Toponym Disambiguation
In this subtask, all names of locations are known by the resolver but not their precise coordinates. The resolver has to select the GeoNames ID corresponding to the expected place among all possible candidates.
it contains:
- Preprocessing for GEO dictionary
- feature engineering (distance and population)
- Logistic Regression Modeling
- Evaluation
Getting Started
Prerequisites
python>=3.72
numpy>=1.15
scikit-learn>=0.20
Installing
Clone this repository
git clone https://github.com/AllenTiTaiWang/SemEval2019_Task12.git
Going to the right Directory
First of all, go to EnrollDec file.
cd SemEval2019_Task12
Make sure you have a file named Final_dataset under file Feature. Final_dataset should be provided by the task , which contains train, dev, and test data.

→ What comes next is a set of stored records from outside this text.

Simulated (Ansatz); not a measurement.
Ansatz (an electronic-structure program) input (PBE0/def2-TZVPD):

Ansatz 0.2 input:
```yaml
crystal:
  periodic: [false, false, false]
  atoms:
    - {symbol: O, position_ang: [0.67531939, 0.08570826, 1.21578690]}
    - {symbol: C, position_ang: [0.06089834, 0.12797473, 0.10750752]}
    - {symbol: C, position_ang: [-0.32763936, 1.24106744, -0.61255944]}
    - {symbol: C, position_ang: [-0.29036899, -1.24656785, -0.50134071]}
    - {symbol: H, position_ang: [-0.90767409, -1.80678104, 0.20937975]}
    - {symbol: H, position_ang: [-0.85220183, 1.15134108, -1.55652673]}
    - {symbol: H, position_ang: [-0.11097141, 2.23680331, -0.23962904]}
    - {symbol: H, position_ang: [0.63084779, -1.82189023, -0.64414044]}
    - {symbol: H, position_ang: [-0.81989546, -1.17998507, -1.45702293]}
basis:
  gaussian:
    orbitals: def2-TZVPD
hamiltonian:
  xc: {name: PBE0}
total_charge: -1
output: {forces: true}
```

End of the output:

cp -r /path/to/Final_dataset /path/to/SemEval2019_Task12/Feature/
Also, create a file named data which contains three empty files: dev, train, and test, and make sure you have a dictionary called geo_dict_with_population_lonalt.txt in this same directory.
mkdir /path/to/SemEval2019_Task12/data
mkdir /path/to/SemEval2019_Task12/data/train
mkdir /path/to/SemEval2019_Task12/data/test
mkdir /path/to/SemEval2019_Task12/data/dev
cp /path/to/geo_dict_with_population_lonalt.txt /path/to/SemEval2019_Task12/data/
This task can't run without data and dictionary.
Pipeline
The command below assumes that Feature engineering and modeling runnung under HPC environment.
Preprocessing
downsize the dictionary and store it in json file.
cd Feature
python3 DicGEO.py
This code generates geoname2id.json and geoid2la.json.
###Feature Engineering
and then upload files on HPC, and run the following scripts under HPC. (highly recommend)
- Make sure you change the path in .sh file before running them.
- Make sure create output and error file in the directory you want.
qsub < CalDistance.sh
qsub < CalDistance_train.sh
qsub < CalDistance_test.sh
These three jobs will create the features for each involved geonameid. it could take a while, since minimum and average distance will be calculated. The result will be in data/dev, data/train, and data/test.
Modeling
In this step, the data in data/train, data/dev, and data/test will be organized into a huge feature matrix, and logistic regression model will then be trained.
qsub < LogReg.sh
Evaluation
Evaluation doesn't need to be conducted under HPC.
Dev Performance
Generate the annotation file from your prediction results
python3 Evaluation/generateann.py
Run their evaluator
python3 Evaluation/SemEvalTask12Evaluator/Evaluator/ToponymEvaluator.py disambiguation/ results/ Disambiguation
Check the dev score
less results/scores.txt
Generate the test annotation predictions
python3 testfinal.py
then the annotation files should be in testann file.